This determination to do right by her daughter naturally brings Mari into contact with the mothers of the girls found in the dunes. A great deal of the film is driven by the dynamic between Mari, whose daughter still hasn’t been recovered, and these women, along with the looming question of whether their experiences are the work of a single killer. Garbus introduces these women organically while still realising that this story is best told through one character, capturing their solidarity even as she retains her focus on Mari as their unofficial ringleader. Once again, this is a significant improvement on the book, which often hesitated about whether to choose a protagonist or emphasise the experience of each victim.
However, the most dramatic element of Garbus’ adaptation is the way she folds these disparate events into a broader Long Island Gothic. Much of the film alternates between New Jersey, where the Gilberts live, and the Ocean Parkway, especially in the second half, when Mari seems to be continually commuting between the two. Yet this shoreline is quite a featureless landscape, and thus difficult to capture in a single shot or sequence, even with the aid of Netflix’s signature drone shots. For that reason, Garbus sets out to evoke this landscape through palette and composition, styling the whole film so that it always feels as if we’re glimpsing the Long Island shore through a windscreen in the midst of winter. Not only does the parched colour scheme partake of the sparse bleakness of the dunes where the bodies are found, but the cinematography has a slightly tinted quality, fusing screen and windshield.

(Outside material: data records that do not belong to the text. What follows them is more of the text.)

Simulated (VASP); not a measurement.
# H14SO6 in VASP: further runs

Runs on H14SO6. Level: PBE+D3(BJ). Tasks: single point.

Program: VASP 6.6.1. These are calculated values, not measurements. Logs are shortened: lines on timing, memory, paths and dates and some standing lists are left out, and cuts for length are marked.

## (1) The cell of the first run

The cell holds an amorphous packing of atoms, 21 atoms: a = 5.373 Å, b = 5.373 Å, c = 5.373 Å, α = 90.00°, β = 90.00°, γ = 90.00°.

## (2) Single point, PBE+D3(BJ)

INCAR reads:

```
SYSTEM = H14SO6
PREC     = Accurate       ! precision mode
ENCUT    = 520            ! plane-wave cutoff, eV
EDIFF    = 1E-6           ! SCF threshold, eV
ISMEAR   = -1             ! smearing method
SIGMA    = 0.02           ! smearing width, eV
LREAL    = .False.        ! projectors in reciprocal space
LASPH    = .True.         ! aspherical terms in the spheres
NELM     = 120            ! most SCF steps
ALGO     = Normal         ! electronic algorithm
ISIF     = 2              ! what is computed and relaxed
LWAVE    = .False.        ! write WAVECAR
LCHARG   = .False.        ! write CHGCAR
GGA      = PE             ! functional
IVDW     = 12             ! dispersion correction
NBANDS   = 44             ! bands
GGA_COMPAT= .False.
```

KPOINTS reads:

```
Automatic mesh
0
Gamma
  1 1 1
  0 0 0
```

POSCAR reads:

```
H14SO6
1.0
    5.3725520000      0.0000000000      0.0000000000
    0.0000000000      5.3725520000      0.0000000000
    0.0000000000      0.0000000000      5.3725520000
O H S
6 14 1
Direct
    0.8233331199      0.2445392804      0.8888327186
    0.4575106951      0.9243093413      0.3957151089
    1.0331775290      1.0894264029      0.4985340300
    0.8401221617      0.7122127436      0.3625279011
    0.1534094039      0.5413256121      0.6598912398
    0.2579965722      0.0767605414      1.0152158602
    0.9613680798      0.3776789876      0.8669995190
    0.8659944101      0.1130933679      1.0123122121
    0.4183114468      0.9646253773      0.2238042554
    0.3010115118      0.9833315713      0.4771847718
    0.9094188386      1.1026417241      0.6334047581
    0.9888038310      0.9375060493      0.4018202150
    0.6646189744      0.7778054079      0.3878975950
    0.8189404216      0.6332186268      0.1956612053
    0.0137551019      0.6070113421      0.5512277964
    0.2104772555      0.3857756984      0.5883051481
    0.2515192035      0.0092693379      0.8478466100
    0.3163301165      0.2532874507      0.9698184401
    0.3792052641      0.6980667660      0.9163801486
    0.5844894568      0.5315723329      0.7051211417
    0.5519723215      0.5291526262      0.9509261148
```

It thus feels as if a vast void is crowding in on every scene, thanks to Garbus’ constant recourse to vacant spaces, occluded perspectives, extreme close-ups and bleary lighting, all of which work to capture the opacity and obscurity of this case – along with the brooding presence of the killer, who most likely has watched the film by now. There’s an eerie contrast between the hi-def Netflix “look” and the blankness of this particular landscape, which remains inscrutable to even the most probing and precise drone shots. That tension reminded me of the recent reboot of Unsolved Mysteries, which also takes the Netflix drone “look” to its forensic and aesthetic conclusion, by presenting us with cases that cry out for – but also resist – the aerial perspectives that have become the streaming service’s stock in trade. In fact, Lost Girls could almost be a special episode of Unsolved Mysteries, composed entirely of re-enactments, and often recalls Garbus’ recent direction on I’ll Be Gone in the Dark as well.

The blankness of the dunes thus becomes a cipher for the eerie aporia at the heart of this case – the moment at which Shannan entered the dunes. Since the case remains unsolved, Garbus can only evoke this possibility, through a lurid green light that looms on the fringes of her mise-en-scene, an alien luminosity on the very edge of things. This green light blooms briefly in the closing act of the film – first in the form of a strobe light at a police party where Commissioner Richard Dormer, played by Gabriel Byrne, glimpses the possibility of a police cover-up; then in the form of a roadside art deco structure (I couldn’t figure out where it was) that Mari glimpses on the cusp of the marsh search that eventually recovers Shannon’s body.
Writing and directing the third act of a film about an unsolved case is a real challenge, so it’s a testament to Werwie and Garbus how well it all comes together here. For one thing, and despite the ambiguity, Mari and Dormer come up with a clear suspect, which gives the final act a propulsive energy that allows it to stay true to Shannan without descending into the dourness that often characterises a certain strand of victim-centred true crime. For another thing, Mari and Dormer are both great foils to an unseen killer and an unresolved case, partly because both characters are themselves unresolved, and partly because Ryan and Byrne quietly slip in two of their best performances in the last ten years. With those two innovations in place, Lost Girls can end boldly – with the discovery of a body that resolves the vanishing, but not the case, which resonates brilliantly through this consummately tactful adaptation.